In addition to everybody else's replies, remember, cell phones are computers. Chant it to yourself: Cell phones are computers. Cell phones are computers. There is nothing that a notebook will need that a cell phone won't need just a year or three later. Cell phones can chew through any amount of power you give them, with augmented reality, being used as laptops with optional shells, the sky is the limit. Do not limit your mental model of cell phones to "glorified phone", the end game is "computer with cell network interface."
Remember that memristors are going to reinvent computer memory by 2014? (speed and power near dynamic RAM, but nonvolatile) When the storage hierarchy gets retuned you may find all of your device's nonvolatile storage in your address space. Or maybe not. http://en.wikipedia.org/wiki/Resistive_random-access_memory
Beyond that…
The ARM 64 bit comes with 31 64 bit registers instead of 14 32 bit registers.
There are a number of instruction set differences, such that you run the same object code on previous architectures.
The NEON unit also gets twice the registers, double precision floating point, and IEEE 754 compliance.
Bitness is more about per-process address space than total RAM. For example, a 32-bit process could not memory map a file over (somewhat less than) 4GB in size, while a 64-bit process doesn't have this problem. Wanting to memory map large files is something you could do on just about any current mobile phone.
Also think Moore's Law. Current phones are sporting 1GB of RAM. It will just be a few years before they exceed 4GB, and it's easier to get the software support ready now.
No it won't be. Some of the high-end phones already have 2 GB, and next year it seems they'll have 3 GB of RAM. So 64 bit is arriving just on time in 2014 (although Cortex A15 supports extension to 40 bit, but using that may be a bit messy):
> When i think of ARM i think of Mobile Phones, total ram isn't an issue(yet?) Are there other advantages?

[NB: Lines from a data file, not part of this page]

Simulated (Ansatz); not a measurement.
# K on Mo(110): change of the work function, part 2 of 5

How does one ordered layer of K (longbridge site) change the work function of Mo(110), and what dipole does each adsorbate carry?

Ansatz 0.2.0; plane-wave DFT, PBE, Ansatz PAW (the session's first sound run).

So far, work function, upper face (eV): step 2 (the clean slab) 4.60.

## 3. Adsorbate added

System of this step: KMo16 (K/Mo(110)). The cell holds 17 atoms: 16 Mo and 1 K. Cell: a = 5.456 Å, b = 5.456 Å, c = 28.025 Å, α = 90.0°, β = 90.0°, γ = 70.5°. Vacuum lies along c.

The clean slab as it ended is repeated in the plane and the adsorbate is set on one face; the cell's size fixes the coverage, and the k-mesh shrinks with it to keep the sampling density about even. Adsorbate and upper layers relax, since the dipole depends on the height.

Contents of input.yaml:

We don't think about it much, but the total power draw of a data center is a huge cost, and ARM servers are lower-power than x86 servers. Every step towards being able to replace x86 servers with ARM ones is saving the people who pay data center power bills lots of money.
ARM64 isn't required for > 4GB physical memory. The cortex-a15 can already address up to 1TB and is already shipping. Only the per process limit is locked to 4GB on a 32 bit core.
I think you're splitting hairs. In fairness, I didn't explicitly call that out, but as soon as you have more than 4GB of memory, there's going to be an application that wants to use more than 4GB. So yes, 64-bit is necessary in my opinion. Especially when you consider the server market.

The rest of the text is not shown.